XNU - Remote Double-Free via Data Race in IPComp Input Path

EDB-ID:

47479




Platform:

macOS

Date:

2019-10-09


=== Summary ===
This report describes a bug in the XNU implementation of the IPComp protocol
(https://tools.ietf.org/html/rfc3173). This bug can be remotely triggered by an
attacker who is able to send traffic to a macOS system (iOS AFAIK isn't
affected) *over two network interfaces at the same time*.


=== Some basics to provide context ===
IPComp is a protocol for compressing the payload of IP packets.

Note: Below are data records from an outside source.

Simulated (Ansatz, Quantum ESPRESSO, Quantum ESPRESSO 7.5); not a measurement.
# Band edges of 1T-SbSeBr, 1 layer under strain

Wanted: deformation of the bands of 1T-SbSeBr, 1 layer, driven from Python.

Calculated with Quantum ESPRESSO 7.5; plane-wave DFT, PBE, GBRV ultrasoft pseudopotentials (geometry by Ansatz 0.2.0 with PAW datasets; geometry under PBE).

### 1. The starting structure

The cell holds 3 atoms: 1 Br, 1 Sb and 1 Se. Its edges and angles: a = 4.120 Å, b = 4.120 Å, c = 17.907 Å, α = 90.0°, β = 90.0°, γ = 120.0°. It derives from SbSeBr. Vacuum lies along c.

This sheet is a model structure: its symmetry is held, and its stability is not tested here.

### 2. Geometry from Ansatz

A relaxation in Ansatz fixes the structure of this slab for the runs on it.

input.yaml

The XNU implementation of IPComp is (going by the last public XNU release)
enabled only on X86-64; ARM64 doesn't seem to have the feature enabled at all
(look for ipcomp_zlib in config/MASTER.x86_64 and config/MASTER.arm64). In other
words, it's enabled on macOS and disabled on iOS.

While IPComp is related to IPsec, the IPComp input path processes input even
when the user has not configured any IPsec stuff on the system.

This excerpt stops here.